Fraudulent eBay Transactions

I’ve been a computer and internet fan for most of my life. My very first email address was through Compuserve (remember them?), and it was something like 241587459. There wasn’t any @ at that time, because I could only send email to other Compuserve subscribers. When the internet became popular, I was there, on my 14.4 modem, watching pages load.

My Dad is the person that introduced me to eBay. He told me it was an online auction site, and it was cool because you could buy just about anything imaginable from regular people. I opened my eBay account in April of 1998, and started buying things right away. And its been shopping nirvana ever since. I’ve purchased just about anything you can imagine on eBay. Guitars, bicycles, stereo equipment, computers, school supplies, web hosting, software, and more. And it has been easy and trouble free.

Until December.

I was shopping for an iPod as a Christmas gift for my brother. I had a solid tip that I was getting something really cool from him, so I wanted to step up my gift giving as well. I got him an 80gb video iPod. I did some shopping, and found them on eBay for a few dollars less than they were going for on Apple’s own website, which is fairly common for tech products on eBay. Cell phones and accessories, computers, iPods, PDA’s, etc. All of these are typically 5-10% less expensive on eBay than they are in retail stores.

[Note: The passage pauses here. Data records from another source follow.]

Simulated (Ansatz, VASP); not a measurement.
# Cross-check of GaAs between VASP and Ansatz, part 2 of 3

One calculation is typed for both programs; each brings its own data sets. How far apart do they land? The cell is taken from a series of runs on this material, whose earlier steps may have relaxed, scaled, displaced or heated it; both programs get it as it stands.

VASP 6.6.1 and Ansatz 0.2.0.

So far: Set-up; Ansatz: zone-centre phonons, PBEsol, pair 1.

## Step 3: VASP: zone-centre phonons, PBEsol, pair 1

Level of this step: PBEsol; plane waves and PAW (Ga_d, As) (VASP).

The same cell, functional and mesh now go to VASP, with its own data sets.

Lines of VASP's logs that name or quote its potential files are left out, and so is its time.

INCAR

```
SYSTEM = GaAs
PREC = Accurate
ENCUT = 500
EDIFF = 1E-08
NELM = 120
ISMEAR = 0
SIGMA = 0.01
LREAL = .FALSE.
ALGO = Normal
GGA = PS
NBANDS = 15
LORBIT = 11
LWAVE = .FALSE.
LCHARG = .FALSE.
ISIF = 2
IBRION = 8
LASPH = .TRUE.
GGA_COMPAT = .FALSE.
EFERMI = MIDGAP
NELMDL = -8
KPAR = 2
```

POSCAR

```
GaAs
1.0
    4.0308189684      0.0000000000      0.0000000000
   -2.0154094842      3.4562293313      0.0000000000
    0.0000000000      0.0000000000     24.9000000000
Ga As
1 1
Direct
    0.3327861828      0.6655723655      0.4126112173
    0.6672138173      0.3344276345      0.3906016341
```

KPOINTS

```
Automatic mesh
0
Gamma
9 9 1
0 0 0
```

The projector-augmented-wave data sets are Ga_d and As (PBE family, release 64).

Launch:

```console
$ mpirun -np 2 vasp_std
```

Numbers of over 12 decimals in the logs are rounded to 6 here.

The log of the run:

After finding my product, I did some research on 2 or 3 different sellers. I won’t buy from anyone that hasn’t been online for at least 2 years, they have to have sold a few products in the same price range as the one I’m considering, and they have to have a 98% or higher feedback rating. It takes no credentials at all to start an eBay account and start selling, so the seller’s history is the only indicator that you have of how the transaction will play out.

I found a seller that met all of this criteria. He had been a member since 2001 and had 100% feedback. I made the purchase and paid via Paypal, because that’s the fastest way of getting the funds to the seller. Plus, if anything goes wrong on the back-end of the deal, Paypal offers some buyer protection (or so I thought).

A week went by with no contact from the seller. No tracking information, not even a note acknowledging the order. I’ve been doing this for 8 years now, so I just figured the seller was wound up with holiday stuff like everyone else, so I sent a follow up email, and also sent it through eBay’s message service.

Another week went by with no contact, so I sent another email and note. This is when I became concerned and looked into Paypal’s protection policy. They only covered $175 of my purchase price, which was alarming.

Three days later I logged in, and his feedback rating had dropped to 4%. 45 different people had left negative feedback for this seller within a period of 3 days. I filed a claim with Paypal immediately and sent emails to the user, eBay and Paypal.

A day later (now 2 and a half weeks after my initial purchase), the seller’s account was closed, so no one could leave feedback for the user.

Paypal never heard anything from the seller, so the claim was decided in my favor, and I received $175 from them. This was significantly less than I paid for the iPod, so this was a net loss for me. Its the equivalent of throwing money away.

Since then I’ve done some research on this, and its a growing trend. What happened, most likely, is that the seller’s account was hacked, and the person that hacked his account listed a bunch of expensive items with no intent of fulfilling the orders. They’re gaining access to an account and trading the good history of the original account holder for cash.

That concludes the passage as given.